On solutions with polynomial growth to an autonomous nonlinear elliptic problem

TL;DR

This paper investigates solutions to a nonlinear elliptic equation with periodic nonlinearity, proving one-dimensionality for solutions with linear growth and constructing solutions with polynomial growth in two dimensions.

Contribution

It establishes that solutions with linear growth are one-dimensional and constructs solutions with polynomial growth in two dimensions, expanding understanding of solution behaviors.

Findings

Solutions with linear growth are one-dimensional.

Existence of solutions with polynomial growth in two dimensions.

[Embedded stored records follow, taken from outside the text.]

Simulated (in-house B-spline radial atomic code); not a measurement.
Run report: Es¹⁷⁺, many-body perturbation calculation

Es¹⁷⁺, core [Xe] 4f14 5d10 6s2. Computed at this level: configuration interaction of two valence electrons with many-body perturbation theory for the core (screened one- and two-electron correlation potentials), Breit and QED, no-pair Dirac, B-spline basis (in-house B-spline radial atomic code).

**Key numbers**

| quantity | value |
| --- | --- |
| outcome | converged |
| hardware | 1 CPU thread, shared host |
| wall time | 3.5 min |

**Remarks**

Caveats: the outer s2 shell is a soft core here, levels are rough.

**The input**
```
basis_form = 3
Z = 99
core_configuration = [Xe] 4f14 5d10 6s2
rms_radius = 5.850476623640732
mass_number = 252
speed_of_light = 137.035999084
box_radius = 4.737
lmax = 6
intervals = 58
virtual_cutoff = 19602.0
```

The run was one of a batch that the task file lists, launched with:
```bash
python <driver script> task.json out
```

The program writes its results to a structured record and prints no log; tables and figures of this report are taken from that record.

Characterization of solutions based on growth rates.

Abstract

We study the following nonlinear elliptic problem [-\Delta u =F^{'} (u) in {\mathbb R}^n] where $F(u)$ is a periodic function. Moser (1986) showed that for any minimal and nonself-intersecting solution, there exist $ \alpha \in {\mathbb R}^n$ and $ C>0$ such that [(*) | u- \alpha \cdot x | \leq C.] He also showed the existence of solutions with any prescribed $\alpha \in {\mathbb R}^n$. In this note, we first prove that any solution satisfying (*) with nonzero vector $\alpha$ must be one dimensional. Then we show that in ${\mathbb R}^2$, for any positive integer $d\geq 1$ there exists a solution with polynomial growth $|x|^d$.